But there's a flip side to that speed.
When everything becomes easier to generate, it also becomes easier to skip understanding. To accept solutions too quickly. To move forward without really questioning things.
At some point I realized that the bottleneck is no longer "can I write this code?"
It's "do I actually understand what should be built and why?"
That's probably the biggest shift for me.
From writing code... to owning outcomes.
It's not just about implementing a feature anymore. It's about deciding if it should exist at all, how it behaves in real life, how users interact with it, and whether it solves anything meaningful.
And that's where most of the growth happened.
I'm still far from having a "perfect product". DevRecall is very much a work in progress.
But even at this stage, the side effects are already there:
I think differently about systems.
I pay more attention to trade-offs.
I'm more comfortable operating in uncertainty.
Things that are really hard to get from tutorials or courses.
If you're a developer and you've been thinking about building something of your own - I'd say just try it.

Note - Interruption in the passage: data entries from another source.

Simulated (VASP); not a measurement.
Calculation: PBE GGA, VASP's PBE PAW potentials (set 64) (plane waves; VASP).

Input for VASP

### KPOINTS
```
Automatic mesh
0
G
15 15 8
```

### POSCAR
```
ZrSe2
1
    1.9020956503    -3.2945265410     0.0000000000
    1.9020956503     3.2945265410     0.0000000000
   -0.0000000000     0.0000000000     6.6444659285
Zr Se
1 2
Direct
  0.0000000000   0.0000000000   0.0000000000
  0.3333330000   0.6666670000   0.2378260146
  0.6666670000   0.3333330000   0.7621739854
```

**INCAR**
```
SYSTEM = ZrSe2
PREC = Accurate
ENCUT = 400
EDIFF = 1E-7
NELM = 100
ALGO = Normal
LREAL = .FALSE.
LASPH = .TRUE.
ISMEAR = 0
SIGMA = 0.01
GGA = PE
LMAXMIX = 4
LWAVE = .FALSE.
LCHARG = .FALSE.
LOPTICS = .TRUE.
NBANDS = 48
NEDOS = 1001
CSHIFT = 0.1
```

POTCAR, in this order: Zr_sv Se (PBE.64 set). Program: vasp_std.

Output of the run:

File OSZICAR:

It doesn't have to be big or ambitious.
Right now, with AI tools, the barrier to entry is probably the lowest it's ever been. You can experiment quickly, validate ideas, and iterate without overcommitting.
Worst case - you learn a lot.
Best case - you build something meaningful.
I started this project just to stay sharp at coding.
Ironically, coding became the least interesting part.
And that turned out to be the most valuable outcome.